Failure to utilize GPUs at NERSC

Peter_Chun_Pang_Li · April 10, 2024, 1:25pm

Hi all, I am currently doing some testing on NERSC’s gpu nodes. I decided to use a really simple lammps script that models the movement of a million argon atoms under short range LJ potential. Everything ran well with the cpu node on NERSC. However, in an attempt to the GPUs at NERSC, I have utilized the GPU nodes while running my LAMMPS script with both the GPU package as well as KOKKOS package, and both ran into some issues

For the GPU package, I ran into the following error:
lmp: /opt/udiImage/modules/mpich/dep/libcurl.so.4: no version information avail>
lmp: /opt/udiImage/modules/mpich/dep/libcurl.so.4: no version information avail>
LAMMPS (2 Aug 2023)
OMP_NUM_THREADS environment is not set. Defaulting to 1 thread. (src/comm.cpp:9>
using 1 OpenMP thread(s) per MPI task
package gpu 1
ERROR: Invalid OpenCL platform ID. (src/GPU/gpu_extra.h:77)
Last command: package gpu 1
srun: error: nid001357: task 0: Exited with exit code 1
srun: Terminating StepId=24183628.0
NERSC has three docker images for LAMMPS:
perlmutter docker READY 78c9bbb876 2023-10-11T15:35:48 nersc/lammps_all:23.08
perlmutter docker READY 1265e04cff 2023-12-05T12:20:10 nersc/lammps_allegro:23.08
perlmutter docker READY a546b186a4 2023-09-19T12:14:13 nersc/lammps_lite:23.08
I was wondering is it because these docker image doesn’t contain the GPU package? Should I build my own lammps from source on NERSC to include the GPU package?

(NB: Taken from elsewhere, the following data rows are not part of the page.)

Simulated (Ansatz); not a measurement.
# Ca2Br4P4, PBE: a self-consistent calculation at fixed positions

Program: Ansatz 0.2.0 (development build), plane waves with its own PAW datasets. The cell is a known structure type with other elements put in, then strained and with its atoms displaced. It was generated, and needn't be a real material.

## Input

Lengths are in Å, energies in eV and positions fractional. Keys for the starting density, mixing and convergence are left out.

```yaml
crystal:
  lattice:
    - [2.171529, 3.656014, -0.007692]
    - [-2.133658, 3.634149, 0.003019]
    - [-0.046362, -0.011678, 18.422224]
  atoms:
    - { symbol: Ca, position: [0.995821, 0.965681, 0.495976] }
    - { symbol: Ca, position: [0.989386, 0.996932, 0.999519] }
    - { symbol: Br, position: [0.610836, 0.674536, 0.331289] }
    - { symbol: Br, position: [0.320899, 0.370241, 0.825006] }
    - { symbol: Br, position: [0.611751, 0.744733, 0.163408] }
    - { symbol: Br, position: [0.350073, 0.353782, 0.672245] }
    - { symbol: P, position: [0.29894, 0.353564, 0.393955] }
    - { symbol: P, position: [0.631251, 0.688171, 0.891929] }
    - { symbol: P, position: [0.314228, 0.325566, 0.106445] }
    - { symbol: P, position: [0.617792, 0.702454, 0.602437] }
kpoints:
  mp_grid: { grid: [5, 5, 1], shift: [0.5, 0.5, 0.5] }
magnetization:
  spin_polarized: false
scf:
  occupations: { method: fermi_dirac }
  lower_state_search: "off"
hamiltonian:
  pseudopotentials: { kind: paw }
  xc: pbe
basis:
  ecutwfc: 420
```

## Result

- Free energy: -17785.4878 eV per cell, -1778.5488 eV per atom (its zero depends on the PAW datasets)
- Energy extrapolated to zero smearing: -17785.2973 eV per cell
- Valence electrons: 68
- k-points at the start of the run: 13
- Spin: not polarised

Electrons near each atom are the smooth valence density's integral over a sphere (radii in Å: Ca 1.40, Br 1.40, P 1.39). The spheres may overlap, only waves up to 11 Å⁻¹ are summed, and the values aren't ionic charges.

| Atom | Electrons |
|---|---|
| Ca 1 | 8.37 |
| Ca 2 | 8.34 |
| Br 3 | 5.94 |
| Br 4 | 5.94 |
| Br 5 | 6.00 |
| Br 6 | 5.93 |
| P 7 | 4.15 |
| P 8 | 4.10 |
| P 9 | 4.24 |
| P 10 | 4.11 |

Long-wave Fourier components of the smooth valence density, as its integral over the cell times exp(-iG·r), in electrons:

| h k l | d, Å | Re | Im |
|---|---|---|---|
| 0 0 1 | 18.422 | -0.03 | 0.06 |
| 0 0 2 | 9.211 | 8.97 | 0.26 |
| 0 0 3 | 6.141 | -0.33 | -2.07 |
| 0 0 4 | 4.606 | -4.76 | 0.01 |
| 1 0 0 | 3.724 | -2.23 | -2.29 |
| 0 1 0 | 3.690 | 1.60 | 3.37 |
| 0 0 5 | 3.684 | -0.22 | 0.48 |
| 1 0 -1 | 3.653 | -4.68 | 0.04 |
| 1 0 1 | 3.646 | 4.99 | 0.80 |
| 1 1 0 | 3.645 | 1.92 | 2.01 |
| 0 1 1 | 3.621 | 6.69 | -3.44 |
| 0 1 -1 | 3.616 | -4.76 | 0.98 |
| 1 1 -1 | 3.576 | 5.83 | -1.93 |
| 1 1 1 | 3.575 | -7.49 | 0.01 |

For the KOKKOS package, I ran into the following warning:
WARNING: Fix with atom-based arrays not compatible with sending data in Kokkos communication, switching to classic exchange/border communication (src/KOKKOS/comm_kokkos.cpp:666)
WARNING: Fix with atom-based arrays not compatible with Kokkos sorting on device, switching to classic host sorting (src/KOKKOS/atom_kokkos.cpp:178)
I have read the previous posts on this forum with regard to the same issue, and I understand that is not an error but just not utilizing the GPUs efficiently. However, after I have looked at my GPUs time after running this, I have not used any of my GPU computation time. So, it means all the work has been pushed back onto the CPU on the GPU node. How can I address this issue?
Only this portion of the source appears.